RBI disappointed bond markets by just cutting the CRR (Cash Reserve Ratio) by 25bps in its policy review on the 30th of October 2012. The market was expecting at least a 25bps repo rate cut, which the RBI did not oblige. The result of the policy disappointment was an upward shift in yield curves across segments. Government bond, corporate bond and swap curves shifted up on the back of status quo on repo rates.
The bond market will take a while to get back on track for hopes of rate cuts going forward. The RBI has indicated that any monetary easing will take place only in the fourth quarter of 2012 and in the meanwhile the market has to live with three inflation data points for the months of October, November and December 2012. Economists are estimating inflation as measured by the WPI (Wholesale Price Index) to trend above September 2012 levels of 7.81% in the coming months. RBI’s end March 2012 target for inflation is 7%.

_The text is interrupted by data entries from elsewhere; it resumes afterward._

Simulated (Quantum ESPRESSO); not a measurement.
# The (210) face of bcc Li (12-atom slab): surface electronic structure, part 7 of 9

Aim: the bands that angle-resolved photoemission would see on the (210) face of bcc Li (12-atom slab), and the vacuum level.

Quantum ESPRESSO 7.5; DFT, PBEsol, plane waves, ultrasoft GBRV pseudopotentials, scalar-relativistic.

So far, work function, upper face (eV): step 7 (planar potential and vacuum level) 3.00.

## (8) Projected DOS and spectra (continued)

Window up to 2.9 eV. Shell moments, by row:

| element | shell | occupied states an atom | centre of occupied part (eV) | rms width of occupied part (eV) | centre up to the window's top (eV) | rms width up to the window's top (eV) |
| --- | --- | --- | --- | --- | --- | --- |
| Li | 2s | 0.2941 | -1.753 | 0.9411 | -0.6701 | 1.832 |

The market will also have to contend with weekly government bond auctions and fortnightly state development loan auctions as the central and state governments go through their borrowing schedule. The government has pegged fiscal deficit at 5.3% of GDP for 2012-13 (against budget estimates of 5.1% of GDP) and has indicated that it will not exceed the full year 2012-13 budgeted net borrowing of Rs 479,000 crores. The bond market does not have any positive surprises from the government in terms of its borrowing though it has no negative surprises at present. The lack of negative surprise on borrowing is not a driver for bond yields coming off.
The CRR cut of 25bps will release Rs 17,500 crores into the system. The system is drawing down around Rs 80,000 crores from the RBI for meeting its daily fund requirements. Bids for repo in the LAF (Liquidity Adjustment Facility) auction of the RBI saw bids average Rs 75,000 crores on a daily basis last week against an average of Rs 85,000 crores seen in the week before last.
Liquidity tightness could be more temporary than permanent. The government is running a positive balance of Rs 20,800 crores with the RBI and this is likely to come back into the system on the back of spending on salaries and subsidies. The festive demand for money leakage from the system in around Rs 20,000 crores over the last one month and this is also likely to stabilize once the season is over in mid November 2012. Banks have also parked around Rs 50,000 crores with mutual funds (at least 60% is in liquid funds or extremely short term income funds) indicating that this money is liquidity on call. System liquidity does not seem as bad as it looks and this will put paid to any hopes of government bond purchases by the RBI to improve liquidity.
Ten year benchmark government bond yields closed higher by 7bps week on week with the 8.15% 2022 bond yield closing at 8.20% levels. The 8.15% 2022 bond is likely to trade in a 8.15% to 8.30% range in the coming weeks on the back of rate cut disappointment.
Corporate bonds saw two, five and ten year AAA bond yields rise by 15bps, 9bps and 5bps respectively on the back of rise in government bond yields. Two year corporate bond yields will trend down from current levels of 8.85% on the back of easing liquidity concerns while five and ten year corporate bond yields will stabilize at current levels of 8.95% to 9%.
One and five year OIS (Overnight Index Swaps) yields rose 15bps and 10bps respectively week on week on the back of policy disappointment. One year OIS yields will stabilize at current levels of 7.70% while five year OIS yields will trend up from levels of 7.10%. Easing liquidity concerns will keep one year OIS yields stable while worries on inflation will take up five years OIS yields.
Government bond auction
The government auctioned Rs 13,000 crores of bonds last week. The bonds auctioned were the 8.07% 2017 bond for Rs 3000 crores, the 8.33% 2026 bond for Rs 7000 crores and the 8.97% 2030 bond for Rs 3000 crores. The cut offs came in at 8.17%, 8.31% and 8.40% levels respectively. The government is scheduled to auction Rs 13,000 crores of bonds this week. State development loans of Rs 4300 crores is scheduled to be auctioned this week.